Friday’s Dinner Buffet

Appetizers:

Baba Ghanuj Spread: Smoked eggplant pureed and mixed with chopped parsley, garlic, parsley and lemon.* GF V

Green Olive Tapenade: Coarsely chopped green olives, walnuts, parsley, onion, lemon and olive oil. *V  GF

Mohamara: Coarsely chopped red bell pepper, chili paste, wheat germs, walnuts, pomegranate molasses and olive oil .V

Hummous: Soft cooked garbanzo bean pureed with garlic, lemon juice and tahini. * V GF

Salad:

Baby Spinach  Salad: Baby spinach tossed with heart of palm, candied walnuts with orange ginger dressing.  *GF  Veg.

Main Dishes:

Beef Kuffta : Ground beef mixed with fine parsley, herbs made into balls and baked in light tomato sauce.

Chicken Shish Twook: Chicken breasts cooked in Sanaa’ signature orange sauce.*GF

Saffron Rice Pilaf: Basmati rice cooked in saffron infused sauce *GF Vegan

Eggplant Bundles: Eggplant slices broiled, stuffed with crushed toasted almond and baked in cilantro tomato sauce.*  GF Vegan.

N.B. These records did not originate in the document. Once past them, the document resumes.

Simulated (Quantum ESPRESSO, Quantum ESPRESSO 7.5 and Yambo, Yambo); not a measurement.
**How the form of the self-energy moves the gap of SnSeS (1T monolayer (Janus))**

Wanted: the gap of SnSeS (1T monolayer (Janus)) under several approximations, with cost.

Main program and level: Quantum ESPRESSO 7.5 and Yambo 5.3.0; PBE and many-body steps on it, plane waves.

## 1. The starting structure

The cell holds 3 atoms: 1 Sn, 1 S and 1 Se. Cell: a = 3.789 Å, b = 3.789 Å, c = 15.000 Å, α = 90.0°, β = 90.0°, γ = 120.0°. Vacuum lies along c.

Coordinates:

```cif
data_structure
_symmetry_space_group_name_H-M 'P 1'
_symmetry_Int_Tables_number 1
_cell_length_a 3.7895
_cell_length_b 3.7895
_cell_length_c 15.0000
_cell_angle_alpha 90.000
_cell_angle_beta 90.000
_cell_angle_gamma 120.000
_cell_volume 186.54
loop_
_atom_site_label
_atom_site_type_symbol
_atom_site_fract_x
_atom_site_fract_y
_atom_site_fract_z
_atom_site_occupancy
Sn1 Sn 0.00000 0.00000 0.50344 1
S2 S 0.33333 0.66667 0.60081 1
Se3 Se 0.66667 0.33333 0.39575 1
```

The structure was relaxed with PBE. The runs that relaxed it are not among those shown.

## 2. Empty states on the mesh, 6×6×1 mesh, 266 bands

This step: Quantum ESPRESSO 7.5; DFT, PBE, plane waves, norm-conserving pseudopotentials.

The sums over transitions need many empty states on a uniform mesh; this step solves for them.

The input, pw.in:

Potato and with Mushroom Brown Sauce: Roasted potatoes cubes topped with mushroom brown sauce, baked and sprinkled with pine nuts. * GF Vegan

Olive Bread and Gruyere Cheese Gratin : Olive bread layered with chopped fresh tomato, scallion and shredded Gruyere cheese. *GF Veg.

The meal is served with fresh baked pita bread and olive feta bread.

The meal comes with  hot tea, coffee and Turkish coffee.